Do you DARE to read this post?

human computer interaction

But you will be damned if you don’t…

So, if you’re reading this article it either means you’re daring by natureand perhaps believes that “fortune favours the audacious” (Desiderius Erasmus), or you were tricked by the loss aversion bias, or you played into the hands of reactance because your freedom of choice was threatened… or you were just plain curious.

These are all psychological principles that are often used to get our attention, both in real life and the digital world. So, you may be wondering, what is the point of using these psychological principles in the first place? Well, I wanted to illustrate the power of using human psychology to induce a certain behaviour, particularly online. With this article I want to highlight the importance of the undeniable relationship between technology and psychology (i.e., the users), and how we need to prioritise this relationship whenever there is a human-computer interaction.

With the rapid advancements of technology and its infiltration into our everyday lives, we can no longer ignore the importance of how the use of technology affects the human being on the other end.

I’ve always been a tech activist, ever since the first day I switched on my dad’s desktop computer back in 1980-something. I took to technology like a duck to water and has always been the one advocating for the use of technology and all of the possibilities it encapsulates. Technology fed my futuristic strength, it had a way of igniting inspiration and visionary ideals within me, and it still does. But, over time, after being in the water long enough, I became vividly aware of the lurking “darkness” underneath its glistening surface. A darkness that, when heedlessly ignored, can start to follow you, so quietly, so unassumingly, almost symbiotic like, until it pulls you into its powerful depths.

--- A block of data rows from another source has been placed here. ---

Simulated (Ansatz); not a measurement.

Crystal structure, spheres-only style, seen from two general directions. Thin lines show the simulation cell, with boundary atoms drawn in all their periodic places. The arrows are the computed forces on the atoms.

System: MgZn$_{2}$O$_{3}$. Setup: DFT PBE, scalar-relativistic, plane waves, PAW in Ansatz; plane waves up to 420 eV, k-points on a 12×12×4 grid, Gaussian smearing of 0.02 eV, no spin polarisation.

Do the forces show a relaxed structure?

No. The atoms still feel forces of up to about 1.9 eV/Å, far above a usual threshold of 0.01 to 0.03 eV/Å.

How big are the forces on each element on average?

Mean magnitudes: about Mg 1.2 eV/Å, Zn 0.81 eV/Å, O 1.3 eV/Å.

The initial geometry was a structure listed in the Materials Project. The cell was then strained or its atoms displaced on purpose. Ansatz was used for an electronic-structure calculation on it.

It is easy to point out the benefits that technology and the digital world bring with, but it is an entirely differently cattle of fish when you try and point out its lurking darkness. Why is this? Well, one primary reason–capitalism! Tech companies are on a mission to monetise and capatilise on user engagement and data at any cost, resulting in downward pressure on their designers and developers to maximise on user growth and engagement. This monetisation pursuit has set off a relentless race for human attention, irrespective of the “huma cost(s)”. But it is exactly these “human costs” that never make it to the balance sheets.

So, how do we start to take the human into consideration? One word: ETHICS!

“A man without ethics is a wild beast loosed upon this world.” Albert Camus

Ethics is often a phrase that often generates a sense of irritation in some people, or gets associated with a set of rules and gets left at the door. But,its importance cannot be overstated or overlooked, not anymore. In fact, ethics should not be a consideration, it should be a way of living and doing work. Imagine doctors did not live by their code of ethics, and debated whether or not they felt like doing their work ethically? Can you just image the extent of the harm?! Why should this be any different for tech companies, designers and developers who have the power to manipulate the human psyche and exploit their vulnerabilities?

Our lives have become so intertwined with technology, leaving tech companies with a considerable amount of power and immeasurable responsibility! For this reason, ethics in human-computer interaction has become indispensable and its value cannot be overstated. As such, every person who has the ability and opportunity to influence, has the responsibility to advocate for ethical design and development. To incorporate it in every tech curriculum, from designers, to developers, to online marketers! It shouldn’t just be a set of rules to read and then never look at again, but a guide of principles to help designers and developers create magic using technology. To use technology to solve real-world problems and better the lives of society at large. Ethics should be about empowering the user, not having power over the user.